Gordon Campbell | Parliament TV | Parliament Today | News Video | Crime | Employers | Housing | Immigration | Legal | Local Govt. | Maori | Welfare | Unions | Youth | Search

 


Housing NZ staff moved from earthquake prone offices

MEDIA RELEASE

9 November 2012

Housing New Zealand staff moved from earthquake prone offices

Housing New Zealand has temporarily relocated a very small number of staff (mainly in tenancy manager roles) for safety reasons.

These relocations have been necessary as the offices previously occupied by these staff do not meet earthquake safety standards. Impacted staff are in Invercargill, Te Kuiti, Greymouth, Nelson, and Kaitaia.

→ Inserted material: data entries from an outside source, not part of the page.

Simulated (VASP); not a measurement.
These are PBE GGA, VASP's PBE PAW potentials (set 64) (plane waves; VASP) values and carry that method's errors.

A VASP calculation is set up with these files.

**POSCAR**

‘We are expecting these staff relocations to have little or no impact on customers, who can continue to contact us anytime at our Customer Services Centre. Tenancy Managers are already mobile and spend around 70% of their time out of the office visiting tenants.

Where these offices also carried out needs assessment work, Housing New Zealand staff are conducting these assessments over the phone in the interim’, Angela Pearce, Acting General Manager Tenancy Services said.

During the next three months more permanent premises will be sourced for these staff. A range of options will be investigated including the possibility of sharing an office with other agencies. ‘Staff health and safety is of paramount importance and is our prime concern in taking this action. While in most cases we have no reason to believe there is any reason for immediate concern, we have acted quickly in the best interests of our staff working in these offices’.

‘Local stakeholders have also been informed and as we don’t own any of these buildings, we are informing and working with the building owners’.

‘A further 88 staff working in four other Housing New Zealand offices have also been advised that the office they occupy is undergoing further evaluation to establish the level of health and safety risk to staff. These offices are in Palmerston North, Hastings, Lower Hutt, and Porirua’.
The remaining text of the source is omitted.